Bonds are no longer recommended. Current research indicates 100% equities to be the best composition leading up to, and past, retirement.

To point, the economic uncertainties around geopolitics, AI, and war, plus irresponsible debt spending by governments and the prospect of QE (and higher inflation), is pushing long term rates steadily higher. There’s a reasonable chance that 30y treasuries are nearing 6% by the end of next year. Remember that rates and bond prices are inversely related. Anyone who holds bonds in this market will likely lose money. Holding to maturity won’t help much either because if inflation continues to rise, as is a major concern, most or all of that 5% yield gets eaten.
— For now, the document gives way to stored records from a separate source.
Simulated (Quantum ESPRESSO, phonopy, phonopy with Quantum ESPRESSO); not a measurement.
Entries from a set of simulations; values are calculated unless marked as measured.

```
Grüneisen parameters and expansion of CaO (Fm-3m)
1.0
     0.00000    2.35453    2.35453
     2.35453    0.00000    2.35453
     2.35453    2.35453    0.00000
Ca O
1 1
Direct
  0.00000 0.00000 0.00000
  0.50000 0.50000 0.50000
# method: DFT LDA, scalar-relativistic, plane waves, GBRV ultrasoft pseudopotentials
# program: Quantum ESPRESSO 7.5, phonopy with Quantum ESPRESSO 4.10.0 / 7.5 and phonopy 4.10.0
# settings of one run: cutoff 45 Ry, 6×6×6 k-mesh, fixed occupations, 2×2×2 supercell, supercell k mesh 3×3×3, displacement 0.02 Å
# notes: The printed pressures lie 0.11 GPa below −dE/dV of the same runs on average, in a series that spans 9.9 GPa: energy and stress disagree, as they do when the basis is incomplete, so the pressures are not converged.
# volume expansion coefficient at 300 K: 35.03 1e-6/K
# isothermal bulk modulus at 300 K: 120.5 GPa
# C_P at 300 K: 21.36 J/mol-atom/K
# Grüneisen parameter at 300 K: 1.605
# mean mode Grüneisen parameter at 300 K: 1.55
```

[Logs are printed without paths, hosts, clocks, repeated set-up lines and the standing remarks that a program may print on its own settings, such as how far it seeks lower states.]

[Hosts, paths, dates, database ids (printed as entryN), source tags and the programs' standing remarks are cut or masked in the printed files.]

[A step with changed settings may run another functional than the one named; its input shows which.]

rootusrootustoday at 8:23 PM

I'm technically not really in pure index funds, I just wanted to avoid trying to complicate my thoughts. Nearly all of my investments are in VFORX or Schwab's equivalent, and have been for a long time. So they are really composed of total market funds, bonds, etc, and Vanguard changes the ratio a bit as 2036 approaches. So while not really an index fund, from my perspective as a lay investor I treat it like that and consider myself an honorary Boglehead. I just put money in and forget about it.

solenoid0937today at 6:39 PM

This is absolutely terrible advice and is out of touch with modern financial understanding. Bonds feel psychologically safer, but lead to failure more often than total market equity portfolios, even when you account for market crashes.